Disrupting the IPO

After relying on venture capital to kick-start their initial growth, start-ups seeking to further expand operations have traditionally been forced to either seek an M&A partner or go public via an initial public offering (IPO). When being acquired isn’t an option or desirable, the IPO has long been seen as the best way forward.

An IPO, of course, isn’t simple to conduct. The process is heavily regulated, involving investment banks, law firms, and a stock exchange on which a company publicly issues and sells shares that any investor can buy and sell. Nevertheless, this is how Facebook raised US$16 billion in 2012, when it became publicly listed on the Nasdaq Stock Market.

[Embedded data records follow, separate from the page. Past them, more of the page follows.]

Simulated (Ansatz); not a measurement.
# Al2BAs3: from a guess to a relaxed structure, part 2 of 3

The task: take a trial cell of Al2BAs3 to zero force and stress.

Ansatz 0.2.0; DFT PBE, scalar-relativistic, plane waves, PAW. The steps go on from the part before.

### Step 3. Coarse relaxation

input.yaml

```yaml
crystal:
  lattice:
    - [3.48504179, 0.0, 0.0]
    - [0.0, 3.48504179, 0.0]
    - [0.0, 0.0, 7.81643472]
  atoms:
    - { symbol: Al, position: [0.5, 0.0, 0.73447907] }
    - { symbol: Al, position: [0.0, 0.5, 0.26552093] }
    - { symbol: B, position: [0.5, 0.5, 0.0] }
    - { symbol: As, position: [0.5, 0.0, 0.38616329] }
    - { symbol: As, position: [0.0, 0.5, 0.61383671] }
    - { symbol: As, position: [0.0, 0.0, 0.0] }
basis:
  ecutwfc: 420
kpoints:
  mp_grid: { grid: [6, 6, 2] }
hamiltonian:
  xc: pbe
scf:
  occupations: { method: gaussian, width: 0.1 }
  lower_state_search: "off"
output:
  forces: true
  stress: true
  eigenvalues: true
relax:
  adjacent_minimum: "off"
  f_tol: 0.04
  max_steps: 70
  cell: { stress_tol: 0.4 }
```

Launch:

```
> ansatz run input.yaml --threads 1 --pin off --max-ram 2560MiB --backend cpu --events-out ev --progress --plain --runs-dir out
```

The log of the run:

But that was so yesterday. After all, recent developments in distributed ledger technology have created a new digital avenue for fundraising that has already started to disrupt demand for IPOs, at least in the fintech world.

Over the past year, five blockchain-based organizations have bypassed traditional avenues for raising cash (e.g., IPOs), choosing instead to rely on initial coin offerings (ICOs)—whereby investors buy cryptocurrency (or cryptographic tokens) issued by the organization onto a blockchain. In each case, the organizations in question raised more than US$150 million to fund their growth in sectors such as decentralized cloud storage (Filecoin) or distributed ledger technology (Tezos).

Because the process is less regulated and bypasses traditional intermediaries such as investment banks, ICOs represent a faster and cheaper way to raise money. Furthermore, an ICO can be a way for the issuer to build a user base and create word-of-mouth among prospective customers before products are even launched. For individual investors, ICOs provide an opportunity to invest across national borders in ventures with high-growth potential.

As things stand, ICOs are riskier than IPOs, because the ventures and their management teams are not vetted by regulators. Like all investments, these investments can be subject to governance failures. For example, at Tezos (a decentralized ledger named after the ancient Greek term for “smart contract,” which is powered by a blockchain designed to evolve and allows participants to directly control the rules of the network) operations were disrupted last year by a bonus dispute that led to a falling out between project founders and the head of a foundation created to manage the funds raised. But as the PlexCoin scam made clear, in the absence of robust regulation there is currently a great temptation for scammers to ride the cryptocurrency wave and con individuals into buying bitcoin to acquire worthless tokens that power imaginary software.

“Imagine Facebook without the fake accounts, the click farms, and the fake “likes.” Imagine dating apps without the predators, the bots, and the scammers.”

However, these are early days and regrettable events should not lead us to throw away the baby with the bathwater. Simply put, when implemented honestly and properly, ICOs can be a great way to grow ventures in today’s digital economy. That said, like any traditional private placement investments, ICOs require investors to do their own due diligence. And if you come across a company that is taking the ICO route simply to substantially cut the costs of raising money, then you might think about sniffing for a rat.

Removing intermediaries and fast-tracking the money-raising process is clearly appealing. But unless the token itself plays a role in the company’s long-term business model, the downsides of conducting ICOs probably outweigh their advantages. Put differently, if the token merely acts as an ersatz for traditional equity, thereby allowing the founders to bypass securities regulation, then I would recommend looking the other way. As they say in the community, just “hodl” on to your bitcoins until you find a better use for them.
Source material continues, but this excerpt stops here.